POTD: Measures of Anonymity #9

Measures of Anonymity #9 Denver, Colorado 2012

There is a hint of individuality in this image; at least that’s the way I interpret the row of smaller windows down towards the bottom of the photo. It suggests that not everything or everybody inside the building is totally uniform, locked into the grid. Still it’s a bit of a depressing shot, in the same way that a jail cell door is depressing. This is also another image that, unless you know what it actually is, can be confusing because of the scale (or lack thereof). Is it a building, or a small lattice of some sort?]]>

7 thoughts on “POTD: Measures of Anonymity #9”

  1. Is this a closer view of #8? Staring at this rather fixedly kind of turns it into an optical illusion that moves. Very interesting! …. or is it my astigmatism?

    1. Yest it is a close-up of #8. I think a lot of these building images have an optical illusion quality. (But then I have astigmatism as well.) I keep thinking that with a little bit of photoshop tweaking I might be able to turn one into something quite “Escheresque.”

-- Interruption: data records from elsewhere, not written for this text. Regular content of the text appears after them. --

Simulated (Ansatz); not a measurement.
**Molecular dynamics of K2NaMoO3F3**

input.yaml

  2. Larry, Re “Escheresque” via Photoshop, try making a duplicate layer of the background & solarizing it. Then mask in/out parts of the original/solarized version. The reversal of tones this produces might help with the Escher effect! 🙂
    Kathy

    1. Kathy, interesting idea. I had been thinking along the lines of how one might reposition sections of an image to achieve effects similar to Escher’s staircases that start and end in the same place. With either approach I think the most difficult part would be to find the time to work on it, so Betty you might have to wait a while, maybe a long while! 🙁

  3. While Kathy has some very good, technical suggestions for “Escherizing” this photo that are worthy of the art, here’s my naive suggestion. While repetitive shapes may not be what you have in mind, I discovered quilter’s have a few tricks for making tesselations. I was fascinated enough to play around with several shapes just to satisfy my curiosity. I was surprised there was actually an organized approach for making the interlocking shapes… no surprise for a mathematician, I’m sure.

    1. Thanks Betty, another good suggestion to put in my “play with someday” file. I don’t know why but seeing the use of the technical term tesselation in association with the down-home skill of quilting seemed surprising at first–but it makes perfect sense!